The Algerians, along with rescue teams from Spain, Taiwan, Pakistan and elsewhere, were part of the patchwork of relief efforts that began Wednesday in Adiyaman and other devastated parts of southern Turkey, including visits from volunteers who brought food from other cities. But the distribution of government supplies — after days of complaints from survivors desperate for help — has been scattered and chaotic at times.
The Turkish government has appealed for international help in the wake of Monday’s earthquakes, which killed more than 12,000 people in Turkey and Syria. Turkish President Recep Tayyip Erdogan toured Hatay province, a focus of the devastation, on Wednesday, announcing that the death toll in the country had passed 9,000 and vowing to rebuild towns and provide shelter for residents left homeless.
However, the anger here at the government’s response was still raw. Crowds gathered outside flattened homes demanding to know why no survivors were being searched for. And they confronted the provincial governor and chanted that Adiyaman had been “abandoned,” according to a video circulating online.
Turkey’s health minister said on Tuesday that at least 900 people had died in the city, 250,000 of them in the largely Kurdish southeast, but residents said on Wednesday the number was likely to be much higher.
Crowds of people gathered around trucks delivering large tents, part of a haphazard relief effort that also included the distribution of water and some clothing. Skirmishes broke out as the tents were thrown from a truck near the city center.

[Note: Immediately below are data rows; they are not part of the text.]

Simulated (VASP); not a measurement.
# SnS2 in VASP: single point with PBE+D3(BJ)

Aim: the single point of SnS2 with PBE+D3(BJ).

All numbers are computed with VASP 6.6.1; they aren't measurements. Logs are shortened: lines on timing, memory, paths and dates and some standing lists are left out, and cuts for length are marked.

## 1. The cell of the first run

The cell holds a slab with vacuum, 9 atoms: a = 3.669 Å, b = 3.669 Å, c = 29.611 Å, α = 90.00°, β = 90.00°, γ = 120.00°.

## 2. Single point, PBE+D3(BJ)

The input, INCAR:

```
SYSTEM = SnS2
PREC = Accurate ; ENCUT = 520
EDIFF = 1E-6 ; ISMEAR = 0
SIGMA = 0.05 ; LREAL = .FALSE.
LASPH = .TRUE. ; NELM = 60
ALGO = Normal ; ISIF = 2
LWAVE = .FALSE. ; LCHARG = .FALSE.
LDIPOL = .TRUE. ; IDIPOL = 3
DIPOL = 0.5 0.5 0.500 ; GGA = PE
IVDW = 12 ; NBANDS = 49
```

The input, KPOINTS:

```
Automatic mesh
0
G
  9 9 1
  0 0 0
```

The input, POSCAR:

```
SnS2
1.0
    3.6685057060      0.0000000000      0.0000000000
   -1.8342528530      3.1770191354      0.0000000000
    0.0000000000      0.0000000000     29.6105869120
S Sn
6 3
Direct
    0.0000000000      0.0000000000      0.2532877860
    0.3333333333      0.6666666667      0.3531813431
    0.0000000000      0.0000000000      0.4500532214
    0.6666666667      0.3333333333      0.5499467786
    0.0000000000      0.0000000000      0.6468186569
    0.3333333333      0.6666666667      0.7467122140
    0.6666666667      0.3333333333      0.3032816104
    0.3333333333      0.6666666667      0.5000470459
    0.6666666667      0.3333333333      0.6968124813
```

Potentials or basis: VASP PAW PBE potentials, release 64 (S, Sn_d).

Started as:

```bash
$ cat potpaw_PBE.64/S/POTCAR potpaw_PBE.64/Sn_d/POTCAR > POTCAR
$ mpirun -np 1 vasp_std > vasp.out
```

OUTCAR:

Somehow Pakize Icer managed to secure one of the tents, which was much bigger than them. She couldn’t seem to figure out how to get it into her car, and instead stood shivering, in a thin sweater, the tent at her feet. She and her family lived between some buildings, she said, and then she started crying because she said her uncle was still missing. “His whole family is dead,” she said. “Will we see better days?”
Esref Tuncer, 60, who came hoping to find blankets, walked away with a pair of thin socks and two sweaters.
He and his family, left homeless after the earthquakes, lived in a hall normally used for families receiving mourners after a death. As he surveyed the scenes around him, he seemed to doubt the promise that life would soon return to normal. “This will take two or three years,” he predicted.
But many tried to help. Just outside the city center, Halil Gulmus, a 60-year-old truck driver who had transported an excavator to Adiyaman, offered a ride out of town to a Syrian family who had lost their home. But the road to the airport was closed, he said, apologizing for letting them down. “Do you need water?” he asked. But what they needed was a tent.
A group of volunteers from the city of Sanliurfa drove around in two vans and handed out honey, chocolate, biscuits, strawberry and banana milk, fruit and diapers. The volunteers, all from the same family, were moved by videos of the destruction in Adiyaman, said Bekir Uludag, 33.
“We saw people were devastated,” he said.
While residents were desperate, the foreign rescuers got to work – including a group of Tunisians, a team from Taiwan and 51 workers from Pakistan. “The situation is very bad,” said Mohammed Farhan Khalid, the leader of the Pakistani team, who compared Turkey’s earthquakes to the 2005 Kashmir earthquake that killed tens of thousands of people.
“We’ve seen this,” he said. “More rescue and help is needed.”
The Algerians arrived late Monday and were “really good,” said Cihan Ozay, 33, whose own sister had just been pulled alive from a destroyed building by Turkish rescuers, whom he also praised.
“They have great equipment,” he said of the Algerians. “They’re taking out all the bodies.”
The Algerian team numbered 86 people — 89 including command personnel — and included six search and rescue dogs, said Colonel Farouk Achour, a spokesman, speaking shortly after his colleagues rescued the two children. The situation in Adiyaman was still “critical,” he said.
“Many people come to ask us to help them.”
For days, two brothers begged for help finding their parents, they said, to no avail. “They ignore us,” said Abdurrahman Calis, 23, a student who came from Istanbul after his brother, Osman Calis, a 27-year-old doctor, told him he had lost contact with their parents after the earthquake.
About ten people lived in the building and the Calis family lived on the first floor. On Wednesday morning, as another day passed, the brothers desperately joined a group of other family members who attempted to search the wreckage themselves, even as the entire building appeared to be collapsing.
Later in the day, however, there were signs that the city was getting more attention. Large generators and earthmoving equipment could be seen on flatbed trucks driving into town. And at the Calis family’s apartment building, a crane arrived and then an excavator – their plea for help was finally answered, Abdurrahman said, gesturing to what was left of his parents’ bedroom.